In today’s time, no longer does the cheap suit wearing, coffee stain bearing, bear of a salesman need to exist. We live in the time of the internet and progressivism, which has opened up channels of information to avant garde buyers about the cars they are seeking. A salesman no longer needs to vehemently hammer in the details of a cars price and specs; many customers already know this information. So where does that leave a salesperson? Salespeople now need to connect with customers and direct them down the path of purchase to this safe haven. Some customers need a strong seller to help them seal their decisions, others want salespeople who are perceptive to their wants and take care of their needs. This is where woman salespeople come in. When speaking to Cammy Mezrahi, Fiat of Westbury, she stated that she has seen many salesmen chase customers out the showroom because of their barbarous selling techniques. She sees women in a showroom as providing simple comforts, a warm smile at the door or a fresh cup of coffee just when you thought you couldn’t stand and look at cars anymore. As well, they aide customers in the buying process with patience and fortitude. Once in a while there comes along customers whose views on woman in the showroom are, well, stuck in the mud. Debbie, a saleswoman from Fiat at Westbury, told me she once dealt with a customer who flat out told her he does not conduct business with women. It is this kind of negligent attitude that has plagued women in the showroom from now to posterity.

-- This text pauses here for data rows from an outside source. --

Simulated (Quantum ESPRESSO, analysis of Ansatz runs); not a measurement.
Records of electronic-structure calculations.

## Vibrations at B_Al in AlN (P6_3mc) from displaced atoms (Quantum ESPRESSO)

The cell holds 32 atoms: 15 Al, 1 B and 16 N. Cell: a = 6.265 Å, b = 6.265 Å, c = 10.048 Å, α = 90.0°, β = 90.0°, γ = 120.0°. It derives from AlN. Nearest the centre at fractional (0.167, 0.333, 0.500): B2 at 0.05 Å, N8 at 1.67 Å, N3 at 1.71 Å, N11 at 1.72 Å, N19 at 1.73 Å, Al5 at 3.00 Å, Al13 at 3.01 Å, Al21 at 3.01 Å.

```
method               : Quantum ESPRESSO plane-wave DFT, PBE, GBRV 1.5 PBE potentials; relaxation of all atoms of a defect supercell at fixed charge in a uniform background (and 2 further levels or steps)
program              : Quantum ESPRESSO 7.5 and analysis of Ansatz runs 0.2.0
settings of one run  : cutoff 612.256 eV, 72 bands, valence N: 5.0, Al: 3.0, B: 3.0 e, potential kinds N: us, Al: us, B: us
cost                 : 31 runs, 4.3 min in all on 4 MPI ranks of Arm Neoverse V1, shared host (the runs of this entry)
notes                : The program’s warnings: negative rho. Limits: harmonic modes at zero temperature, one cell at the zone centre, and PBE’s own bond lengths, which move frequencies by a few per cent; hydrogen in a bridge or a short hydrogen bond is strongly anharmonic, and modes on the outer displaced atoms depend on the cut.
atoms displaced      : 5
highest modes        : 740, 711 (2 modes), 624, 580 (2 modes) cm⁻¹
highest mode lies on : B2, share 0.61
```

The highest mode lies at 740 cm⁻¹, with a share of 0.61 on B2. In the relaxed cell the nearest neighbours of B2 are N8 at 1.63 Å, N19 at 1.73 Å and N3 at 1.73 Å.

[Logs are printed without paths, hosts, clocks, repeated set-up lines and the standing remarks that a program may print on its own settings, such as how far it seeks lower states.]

When asked whether the percent of men and women will ever be equal in the auto business a Debbie responded “No way.” The Car dealership has long been known as a battle zone, where male virility comes to compete. In a commission based business the dealership will turn into a jungle, where survival of the fittest will reign supreme. Those with the most apt skills and persistent tactics will lasso in the most customers. This style of salesmanship has been bolstered in showrooms for years. But what if times have changed? What if customers are no longer looking for direction and information or “being sold” on a car? Customers today have more information than ever before, with the ability to summon large forms of information without even leaving the warm comfort of their beds and spouses. When a customer comes into a showroom they usually know the rough price of a car, and some other vital information. This takes an important tactic out of the hands of salesmen, deception.
This has led to different skills being utilized by men and women. Customers want to feel secure buying from a salesperson, and sometimes the overanxious, hyperactive car salesman who keep telling you, this is the one you want, just won’t cut it. This is where female expertise comes in. Some male customers come into dealerships and want to feel like they are home and a woman’s touch definitely caters to male and female buyer. When asking a seasoned employee of Westbury Jeep Chrysler Dodge, Hinda Russo, she stated that a woman’s apparent weakness can be turned into strength. A good saleswoman is an unassuming “force to be reckoned with.” There is nothing more powerful in sales, her sincere caring, friendly smile, patience and pride in achievement will see her through the most difficult customers.
Some of the strengths of a woman in a dealership are intangible. When dealing with a customer Cammy Mezrahi stated that she is more in tune with the needs of the customer and offers a stress free buying experience. Men may be more likely to press a customer, or direct them to a certain vehicle they know they can up-sell. When asked what some of the weakness’ are of woman in a dealership Cammy Mezrahi stated that woman may be “soft sellers”; a term which has slowed women down in showroom like a needed oil change or bad tune up. Though a soft seller is not typical of all woman salesmen, it may be more likely linked.
The social stigmas in a dealership will be stagnant if we do not act to change them. We must not let the opinions of a few interfere with the sentiments of the many and we must look to change ourselves before we can expect any change in the showroom.